STEMMA History

Development of the STEMMA® ("Source Text for Event and Ménage MApping”) data model and source format began around 2011. This page charts its chronological history.

Draft [2012-01-02]


First draft specification uploaded to new STEMMA Web site.

Draft [2012-04-27]

The STEMMA research notes were collected together and made (almost) readable. The 70+ pages were uploaded to the STEMMA site as a resource for any similar work on family history data to utilise.

V1.0 [2012-07-16]

STEMMA passed from being a draft specification to the first fully working version.

A number of its features were streamlined or revised as a result of it being applied to my own data, and following further research. The copious associated Research Notes were updated in keeping with the new specification, and supplemented by a Data Model section that shows the model being applied to a number of case studies.

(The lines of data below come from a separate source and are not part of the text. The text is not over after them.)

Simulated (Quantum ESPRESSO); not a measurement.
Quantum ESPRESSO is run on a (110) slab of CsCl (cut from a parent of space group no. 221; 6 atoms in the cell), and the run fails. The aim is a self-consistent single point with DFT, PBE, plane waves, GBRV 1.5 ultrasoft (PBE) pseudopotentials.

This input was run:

New or improved features include:


  • Rationalised way of extending partially controlled vocabularies in order to support custom types, subtypes, roles, styles, and other tag values.
  • Unified approach to defining core and custom properties for Persons and Places.
  • Streamlined handling of multi-valued properties (and of Citation/Resource parameters) such as 'Roles'.
  • Support for local-events (i.e. that only affect one person).
  • Support for Events with multiple sources of information, i.e. multiple sets of properties for each associated Person.
  • Support for Dublin Core semantic tags for both Person/Place properties and Resource/Citation parameters. Support for their machine-readable OpenURLs.
  • Streamlined approach to Person and Place names that retains their unified handling but accommodates name types, name styles and sorting for different cultures.
  • Support for Dual Dates (aka Double Years).
  • Support for URL hyperlinks in narrative.
  • Support for general reference notes in narrative.
  • Copyright and other permissions/prohibitions.
  • Identification of physical artefacts as Resources.
  • Extended inheritance mechanism to Resources (e.g. attachments) and Citations (e.g. sources) so that the same details may be shared between multiple entities.


V2.0 [2013-05-28]


STEMMA underwent a considerable number of refinements to both strengthen and streamline its specification. Features include:


  • Better support for recording transcriptions, including uncertain characters, marginalia, original emphasis, alternative spellings/meanings.
  • Better separation of evidence from conclusion for marked-up references and for Property values.
  • Generic Group concept that can be used to model time-dependent Sets of Person, e.g. family units.
  • Support for attribution of individuals, whether represented within the family history or external to it. Contact details, including address, phone, email addresses, Web sites, and messaging systems.
  • Revised date-string representation for world calendars.
  • Downloads section added to Web site.


V2.1 [2013-10-16]


Changes include:


  • Changes to NoteRef. Added new Anom element for transcription anomalies.
  • Allow <br> in orig-text data.
  • Added Hamlet place-type.


V2.2 [2014-04-17]


Changes include:


  • Changed Group to also represent real-life entity rather than just Person Sets. Include hierarchy, events, alternative names, subtype, resources (docs & photos).
  • Added GroupRef mark-up.
  • Added GroupRef data-type.
  • Move Person GroupLnk inside EventLnk/Eventlet.
  • Split BirthEvent/DeathEvent to allow for Eventlet.
  • Have equivalent to Birth/Death (Creation & Demise) for Group and Place. Replaces Void in Places.
  • Handle "related entities" with JoinFrom (in Creation), SplitTo (in Demise), and RelatedTo elements in Place/Group.
  • Simplify Eventlet by removing hierarchy support.
  • Persisted Counters in Dataset header for assisted key generation.
  • Added GroupProperties to ExtendedProperties.
  • Event Place optional in Eventlet.
  • Resource entity distinguishes physical artefacts and images thereof.
  • Improved digital data-types for Resources.
  • Sensitivity levels accepted on Resources (e.g. photographs and documents).
  • External IDs accepted on Person, Place, Group, and Event entities.



V3.0 [2014-10-20]


Major change to trim excess flexibility, and to address certain known failings:


  • Could not represent the Properties for unidentified or incidental people in a given source.
  • Overloading of Role Property with relationships.
  • Problems representing a “directed Property”, to another entity reference, as opposed to, say, Head.Wife.
  • Cannot inherit from an Event when it has Detail elements in it.
  • Representation of top-level research reports.


Changes include:


  • Reversal of Person-to-Event (etc) links to place Properties in the Event, alongside the respective source details.
  • Added References element to Event for representing subject references in the sources, and their respective Properties. This element supersedes the previous Detail element.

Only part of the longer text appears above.